DynamoDB Overview¶
Traditional Architecture¶
- Traditional applications leverage RDBMS databases
- These databases have SQL query language
- Strong requirements about how the data should be modeled
- Ability to do query joins, aggregations, complex computations
- Vertical scaling (getting more powerful CPU / RAM / IO)
- Horizontal scaling (increasing reading capacity by adding EC2 / RDS Read Replicas)
NoSQL databases¶
- NoSQL databases are non-relational databases and are distributed
- NoSQL databases include MongoDB, DynamoDB, ...
- NoSQL databases do not support query joins (or just limited support)
- All the data that is needed for a query is present in one row
- NoSQL databases don't perform aggregations such as SUM, AVG, ...
-
NoSQL databases scale horizontally
-
There's no "right or wrong" for NoSQL vs SQL, they just require to model the data differently and think about user queries differently.
Amazon DynamoDB¶
- Fully managed, highly available with replication across multiple AZs
- NoSQL database - not a relational database
- Scales to massive workloads, distributed database
- Millions of requests per seconds, trillions of rows, 100s of TB of storage
- Fast and consistent in performance (low latency on retrieval)
- Integrated with IAM for security, authorization and administration
- Enables event driven programming with DynamoDB Streams
- Low cost and auto-scaling capabilities
- Standart & Infrequent Access (IA) Table Class
DynamoDB - Basics¶
- DynamoDB is made of Tables
- Each table has a Primary Key (must be decided at creation time)
- Each table can have an infinite number of items (rows)
- Each item has attributes (can be added over time - can be null)
- Maximum size of an ittem - 400KB
- Data types supported are:
- Scalar Types - String, Number, Binary, Boolean, Null
- Document Types - List, Map
- Set Types - String Set, Number Set, Binary Set
DynamoDB - Primary Keys¶
- Option 1: Partition Key (HASH)
- Partition key must be unique for each item
- Partition key must be diverse so that the data is distributed
- Example: user_id for a users table
- Option 2: Partition Key + Sort Key (HASH + Range)
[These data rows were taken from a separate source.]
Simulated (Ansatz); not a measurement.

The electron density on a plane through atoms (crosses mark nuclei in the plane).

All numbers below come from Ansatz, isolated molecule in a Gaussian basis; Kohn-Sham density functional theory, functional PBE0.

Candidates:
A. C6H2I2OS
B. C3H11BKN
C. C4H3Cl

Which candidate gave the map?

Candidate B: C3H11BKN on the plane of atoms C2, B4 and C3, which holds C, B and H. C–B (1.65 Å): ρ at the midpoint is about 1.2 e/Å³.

- The combination must be unique for each item
- Data is grouped by partition key
- Example: users-games table, user_id for partition key and game_id for sort key.
Partition Keys - Excercise¶
- We're building a movie database
-
What is the best partition key to maximize data distribution?
- Movie_id
- Producer_name
- Leader_actor_name
- Movie_language
-
Movie_id has the highest cardinality so it's a good candidate
- Movie language doesn't take many values and may be skewed towards English so it's not a great choice for the partition key.